Thursday, December 13, 2001

Last day in New Orleans....extremely humid, spotty rain all day. People say it's cool, but I'm still sweating buckets and getting the clammy, greasy feeling on my skin.

Today I did a bit of packing, and headed back downtown. My mission today was to check out the New Orleans Museum of Art. I got down to Canal Street, and through talking to several extremely rude people decided to take the 46 City Park bus. Big mistake! Actually it wasn't too bad....definitely went through some questionable neighborhoods along Basin Street and Orleans Street. Seemed like I was in the Projects. Unemployment must be running pretty high in those neighborhoods, coz everyone was out on their front stoops, not really doing much of anything. We ended up on the west (er...uptown) side of City Park, so I had to walk across to the other side to get in on the Esplanade Ave. entrance. I finally made it to the Museum, and spent all afternoon there as well.

Fascinating variety of art there, for sure. The first floor was devoted to special exhibits, right now that being the Martele Silver Collection. These were handcrafted silverware pieces created by craftsmen of the Gorham Mfg. Company of Rhode Island from 1897-1912. Apparently they were the first response to Art Nouveau design in North America, and were progenitors to the modernist movement. They were figured very prominently at the 1900 Paris World's Fair and were extremely sought after over the next two decades. These pieces displayed incredible craftsmanship. I kept thinking about the first class table settings on the Titanic when I saw all of this stuff.
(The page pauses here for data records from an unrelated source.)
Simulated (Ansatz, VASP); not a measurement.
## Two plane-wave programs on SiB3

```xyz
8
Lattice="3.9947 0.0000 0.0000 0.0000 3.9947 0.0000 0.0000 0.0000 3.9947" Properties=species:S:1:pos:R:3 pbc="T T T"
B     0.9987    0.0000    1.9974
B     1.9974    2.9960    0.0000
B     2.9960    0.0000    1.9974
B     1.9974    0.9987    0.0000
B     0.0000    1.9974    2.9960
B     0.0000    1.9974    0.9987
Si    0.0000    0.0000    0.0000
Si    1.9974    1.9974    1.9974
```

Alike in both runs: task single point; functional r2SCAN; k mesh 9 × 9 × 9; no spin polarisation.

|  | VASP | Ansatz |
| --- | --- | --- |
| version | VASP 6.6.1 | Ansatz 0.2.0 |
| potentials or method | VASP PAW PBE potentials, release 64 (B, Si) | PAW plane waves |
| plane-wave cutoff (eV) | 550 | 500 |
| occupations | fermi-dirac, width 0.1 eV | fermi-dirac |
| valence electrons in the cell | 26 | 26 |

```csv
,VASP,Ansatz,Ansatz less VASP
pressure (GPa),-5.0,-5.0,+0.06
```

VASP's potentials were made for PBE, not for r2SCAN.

Disappointingly, the 17th century Dutch artist exhibits on the first floor were closed for some reason. I followed a tour group around for awhile, but the guide was really dumbing stuff down for the fat American tourists that were there, so I ventured off on my own again. There were also lots of 15th to 18th cent. Italian Renaissance paintings on the main and 2nd floor galleries. The second floor also housed French 17-19th century art, and European, American, and Louisianian 19th and 20th century pieces, including an impressive collection of Picassos, Renoirs, Rodins, and Degas. Edgar Degas' family lived in New Orleans, and he visited here often. He was the only French impressionist to paint in the U.S.

Of special note on the 2nd floor were the Decorative Arts section, including a huge ceramics collection, esp. Belleek and Meissen porcelain. There was some glassware pieces there from well over 2,000 years ago. The Faberge section was very cool. The detail that was involved in the pieces was incredible, and what's even more incredible is that most of the detail was made from precious jewels, metals, etc. There were three Imperial Easter eggs from 1893, 1895, and 1912. There were many flowers, clocks, and such other things as cigarette boxes, opera glasses, and photo frames. What I thought was really interesting was the Imperial Basket of Lilies of the Valley. It was a tiny arrangement of these flowers, but all made out of gold, diamonds, and other precious stones.

The third floor contained all of the global art collections. There was a huge variety of aboriginal pieces from Oceania, Africa, and North and South America in the pre-colonial periods. There was also a large collection of Japanese, Chinese and Indian Art, such as Chinese porcelain jars, Dynasty ceramics, Japanese silk screens, and Indian paper art using tempera and gold.

After I left the cold, air conditioned museum, the humidity and warmth outside felt like getting hit with water. I took another bus down Esplanade Avenue, took one last walk through the French Quarter, and had a last meal at a Creole restaurant named Gumbolaya consisting of Crawfish cakes, Gumbo, Red beans and rice, and Jambalaya. It was fantastic. I walked down Bourbon Street to Canal and caught the Magazine bus back to Bill and Ed's.

I'm going to relax for the rest of the evening. My flight for Denver leaves tomorrow morning at 9:30. I took out some more money today - hopefully enough for a cab to the airport and an airporter bus out of Denver International to downtown Denver and back while I try to kill seven hours tomorrow afternoon. Then it's off to Calgary tomorrow evening, and to Jeff's Christmas party as soon as I get home. *Sigh* ...another trip coming to an end, but I'll be glad to get back to my arctic desert home.

I spent WAY more money here than I thought I would. The conversion simply destroys you. A Canadian pays on par here what they would back home, plus having to add 60%. This will be my last trip to the United States for a long time. It seems ironic that Canadians can pretty much go anywhere else in the world and get great rates on the Canadian dollar, except for here. And where did I decide to go vacationing? You guessed it.....

At least I got to send my dance gear order from Action Dancewear to Bill and Ed's place with the 2 pairs of M.Stevens tights and 3 BalTogs bodysuits. That'll save me some hefty duty charges when I cross the border with it packed away in my suitcase. I also got the "Hard Heroes" movie sent here -- the customs office wouldn't allow it across the border because of it's content. I mean, please, it's a wrestling/bondage/hero-villain fantasy. What a bunch of prudes. That's coming across the border with me as well!

Next trip? Well, I had been thinking about going somewhere in the spring, but that may be a little to premature. I'm definitely going to Montreal-Ottawa this summer for a week again, but Joe and I are thinking about Mexico for two weeks in the fall. Cancun for one week, Cozumel for the other. Now that sounds like an awesome time!

I love New Orleans...I'll be back again someday.